Vilhelm Peter Carl Petersen was a Danish landscape painter. He was one of the first Danish landscape painters to work on Bornholm and in the moorlands of Jutland. Small fishing villages were especially attractive to him.
Vilhelm Petersen was born in Copenhagen. He was the son of a wagon manufacturer. In 1830, he became a student at the Royal Danish Academy of Fine Arts where he studied landscape painting. His work was first featured at the Charlottenborg Spring Exhibition in 1833. His first painting, A Party in Nødebo, was purchased by the Kunstforeningen.
He received a travel stipend from the Academy in 1848 but, because of the political unrest in Europe, had to postpone leaving until 1850. Travelling to Italy by way of the Netherlands, Germany and the Tyrol, he spent two years in Rome.

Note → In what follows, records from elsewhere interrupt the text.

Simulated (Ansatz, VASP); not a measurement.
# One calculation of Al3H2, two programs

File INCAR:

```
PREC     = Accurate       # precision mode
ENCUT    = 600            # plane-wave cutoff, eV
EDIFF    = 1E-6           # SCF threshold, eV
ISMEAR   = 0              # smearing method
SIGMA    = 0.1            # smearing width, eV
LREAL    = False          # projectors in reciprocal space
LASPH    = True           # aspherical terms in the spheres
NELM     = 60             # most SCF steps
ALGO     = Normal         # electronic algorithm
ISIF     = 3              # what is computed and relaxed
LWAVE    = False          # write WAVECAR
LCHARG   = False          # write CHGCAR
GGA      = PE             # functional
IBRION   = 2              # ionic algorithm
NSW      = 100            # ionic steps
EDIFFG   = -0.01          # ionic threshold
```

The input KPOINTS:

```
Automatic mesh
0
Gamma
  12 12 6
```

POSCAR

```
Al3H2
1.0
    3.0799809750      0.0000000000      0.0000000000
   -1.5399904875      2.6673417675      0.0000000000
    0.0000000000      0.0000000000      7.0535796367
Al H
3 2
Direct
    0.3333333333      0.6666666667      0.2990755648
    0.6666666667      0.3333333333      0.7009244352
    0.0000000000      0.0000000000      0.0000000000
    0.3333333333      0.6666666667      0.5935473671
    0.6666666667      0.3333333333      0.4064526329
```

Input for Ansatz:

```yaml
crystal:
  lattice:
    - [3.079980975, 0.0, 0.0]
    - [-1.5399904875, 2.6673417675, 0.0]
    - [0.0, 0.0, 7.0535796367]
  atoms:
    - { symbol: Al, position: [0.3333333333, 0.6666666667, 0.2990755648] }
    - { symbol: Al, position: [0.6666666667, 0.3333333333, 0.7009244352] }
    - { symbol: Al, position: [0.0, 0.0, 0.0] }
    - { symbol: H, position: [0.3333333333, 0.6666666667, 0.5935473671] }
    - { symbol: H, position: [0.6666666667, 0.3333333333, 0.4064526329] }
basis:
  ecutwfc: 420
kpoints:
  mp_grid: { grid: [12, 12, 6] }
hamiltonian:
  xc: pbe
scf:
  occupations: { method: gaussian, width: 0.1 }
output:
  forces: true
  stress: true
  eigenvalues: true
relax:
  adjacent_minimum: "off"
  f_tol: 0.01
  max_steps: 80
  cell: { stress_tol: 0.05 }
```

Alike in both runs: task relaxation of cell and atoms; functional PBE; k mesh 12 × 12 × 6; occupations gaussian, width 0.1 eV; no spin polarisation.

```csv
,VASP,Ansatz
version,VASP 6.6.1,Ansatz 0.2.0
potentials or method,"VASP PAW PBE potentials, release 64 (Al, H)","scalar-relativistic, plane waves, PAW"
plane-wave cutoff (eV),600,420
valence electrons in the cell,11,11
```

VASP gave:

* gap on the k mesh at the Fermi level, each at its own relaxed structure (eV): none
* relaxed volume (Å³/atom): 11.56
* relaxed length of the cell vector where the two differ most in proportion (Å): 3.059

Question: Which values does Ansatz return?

He exhibited regularly until 1860, then stopped for a few years; holding some major showings from 1873 to 1874. Part of this break was due to family obligations that arose from his father's illness and death and the necessity of taking work as a drawing teacher. In 1864, he married Sophie Margrethe Sørensen-Groth (1838-1916), the daughter of a retired sea captain. In 1877, he was a recipient of the "Sødrings Legat", an endowment for artists established by the painter Frederik Sødring.
He died in Copenhagen and was buried at Assistens Cemetery. His art is on display at the National Gallery of Denmark as well at Øregaard Museum, Bornholm Art Museum, Sorø Art Museum, Helsingør City Museum, Skovgaard Museum and Randers Museum of Art.